A Quick Note on Mental Health 


It would be remiss not to mention that for some employees, the increased social pressure to drink during a tournament — at work events, after-work screenings, or simply cultural expectation — can be difficult. Employees in recovery, those with alcohol dependency, or those who simply do not drink can sometimes feel excluded or marginalised during these periods. 

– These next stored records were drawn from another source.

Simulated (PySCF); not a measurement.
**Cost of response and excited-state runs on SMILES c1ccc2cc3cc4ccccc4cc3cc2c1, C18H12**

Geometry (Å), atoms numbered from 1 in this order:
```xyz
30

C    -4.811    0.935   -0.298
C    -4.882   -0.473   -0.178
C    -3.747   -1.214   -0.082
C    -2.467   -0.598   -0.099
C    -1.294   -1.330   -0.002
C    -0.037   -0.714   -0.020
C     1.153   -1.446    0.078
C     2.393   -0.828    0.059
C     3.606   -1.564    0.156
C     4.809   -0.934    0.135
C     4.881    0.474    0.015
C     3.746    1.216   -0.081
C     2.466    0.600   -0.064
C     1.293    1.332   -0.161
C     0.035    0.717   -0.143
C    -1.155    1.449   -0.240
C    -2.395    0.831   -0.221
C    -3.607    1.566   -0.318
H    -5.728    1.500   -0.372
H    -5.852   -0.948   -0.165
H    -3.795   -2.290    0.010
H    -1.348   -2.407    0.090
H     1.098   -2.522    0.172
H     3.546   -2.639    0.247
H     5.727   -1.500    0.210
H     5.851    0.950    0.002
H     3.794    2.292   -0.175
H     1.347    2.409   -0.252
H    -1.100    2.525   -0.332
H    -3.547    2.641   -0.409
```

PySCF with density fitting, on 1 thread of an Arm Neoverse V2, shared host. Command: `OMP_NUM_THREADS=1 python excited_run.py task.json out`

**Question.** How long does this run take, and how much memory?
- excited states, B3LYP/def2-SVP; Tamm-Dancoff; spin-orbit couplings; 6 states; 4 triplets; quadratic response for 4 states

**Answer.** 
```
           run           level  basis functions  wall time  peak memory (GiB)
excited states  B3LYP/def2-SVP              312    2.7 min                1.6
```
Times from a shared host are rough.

A thoughtful employer will ensure: 

  • Non-alcoholic options are available at any workplace social events 

  • There is no pressure to attend alcohol-focused gatherings 

  • EAP services are visible and employees know how to access them 

 

Summary — The Employer's Checklist 


  • Review and re-issue your alcohol and substance misuse policy 

  • Issue a sensible pre-tournament communication to all staff 

  • Brief line managers on how to handle suspected impairment 

  • Decide your position on flexible working arrangements — and apply it consistently 

  • Ensure any workplace screening events are alcohol-free or carefully managed 

  • Document all incidents clearly and follow your disciplinary process 

  • Support employees who may struggle with the social drinking culture around the tournament 


The World Cup should be a positive moment — even in the workplace. With the right policies, clear communication, and sensible management, you can support your team's enjoyment whilst maintaining the safe, productive environment you and they deserve.